Although the attack did little material damage to Japan, the effect of the air raid on the Japanese capital itself was enormous. Admiral Yamamoto Isoroku’s fear of a U.S. carrier strike against the homeland, deemed “unreasonable” by the Naval General Staff, had occurred unimpeded. The Doolittle Raid dissolved the residual doubts harbored within the Japanese staff whether or not a thrust against the important U.S. advanced naval base at Midway, an important element in Yamamoto’s plan to draw out U.S. aircraft carriers, should be attempted. The reality of U.S. bombers over Tokyo skies forced them to accelerate the expansion of their strategic defensive perimeter. This would culminate in the planned invasion of the Midway Islands in the central Pacific. U.S. cryptanalysts had penetrated the Japanese JN25 naval code, however, and Pacific Fleet commander Adm. Chester Nimitz ordered his carriers to intercept the Japanese naval force. At the subsequent Battle of Midway (June 4 – 7, 1942), U.S. naval air power destroyed Japan’s first-line carrier strength and reversed the tide of the war in the Pacific.

After America’s resounding victory at Midway and with the Japanese navy reeling, the Japanese army carried out a terrifying campaign of reprisals against the Chinese. The second Sino-Japanese War had somewhat reached a stalemate in 1942, but the raid highlighted the threat posed by Nationalist-controlled territory along the Chinese coast. Within days of the raid, Japanese planners began formulating a campaign to neutralize the airfields and punish those who were deemed helpful to the Doolittle Raiders. In early June 1942, the Japanese launched an offensive into Chekiang and Kiangsi, and the brutality directed at the civilian population was unspeakable. Trinkets and souvenirs left by the Doolittle Raiders—parachutes, cigarettes, and other military gear—doomed entire villages, as the Japanese judged all the residents as being complicit. Japanese bombers devastated Chuchow and Kiangsi’s provincial capital of Nancheng. Entire populations were simply wiped out. It is estimated that some 250,000 civilians were killed during the reprisal campaign.
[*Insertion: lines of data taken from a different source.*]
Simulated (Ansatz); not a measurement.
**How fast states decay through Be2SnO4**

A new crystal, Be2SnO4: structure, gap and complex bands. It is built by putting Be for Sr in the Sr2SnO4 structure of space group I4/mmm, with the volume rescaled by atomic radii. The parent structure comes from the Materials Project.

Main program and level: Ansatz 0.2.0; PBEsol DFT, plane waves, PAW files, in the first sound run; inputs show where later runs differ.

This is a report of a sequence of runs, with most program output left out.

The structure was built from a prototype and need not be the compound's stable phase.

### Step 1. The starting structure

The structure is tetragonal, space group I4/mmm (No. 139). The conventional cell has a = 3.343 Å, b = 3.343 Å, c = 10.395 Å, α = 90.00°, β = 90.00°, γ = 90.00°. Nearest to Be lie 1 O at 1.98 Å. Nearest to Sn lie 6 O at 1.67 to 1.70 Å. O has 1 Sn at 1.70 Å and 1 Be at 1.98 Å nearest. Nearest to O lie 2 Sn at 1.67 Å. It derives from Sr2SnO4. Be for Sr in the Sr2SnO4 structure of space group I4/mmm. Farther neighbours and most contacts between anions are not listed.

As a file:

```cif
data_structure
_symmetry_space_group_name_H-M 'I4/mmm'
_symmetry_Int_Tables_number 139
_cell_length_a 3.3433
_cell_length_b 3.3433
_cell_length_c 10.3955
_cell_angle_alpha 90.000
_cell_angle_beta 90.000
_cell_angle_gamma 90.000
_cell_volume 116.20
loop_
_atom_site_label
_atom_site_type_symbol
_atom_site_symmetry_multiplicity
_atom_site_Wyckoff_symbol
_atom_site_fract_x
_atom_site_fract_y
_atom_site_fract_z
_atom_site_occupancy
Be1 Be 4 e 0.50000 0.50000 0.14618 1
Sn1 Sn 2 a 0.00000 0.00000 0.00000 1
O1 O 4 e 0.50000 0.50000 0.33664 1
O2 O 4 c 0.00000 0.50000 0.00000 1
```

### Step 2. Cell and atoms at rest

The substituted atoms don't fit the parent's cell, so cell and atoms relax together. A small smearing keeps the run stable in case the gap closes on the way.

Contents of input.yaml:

As for the raiders, Doolittle, in addition to the nation’s top honor, also received two Distinguished Service Medals, the Silver Star, three Distinguished Flying Crosses, Bronze Star, four Air Medals, and decorations from Great Britain, France, Belgium, Poland, China, and Ecuador for his service during the war. He retired from active service with the Air Force in 1946 as a lieutenant general. He passed away in 1993 at the age of 96 and is buried at Arlington National Cemetery. Lt. Col. Dick Cole, who served as Doolittle’s co-pilot, died in April 2019. He was the last living Doolittle Raider. In 2018, a museum commemorating the raid and celebrating the Chinese villagers who helped the American air crews opened in Chuchow (Quzhou).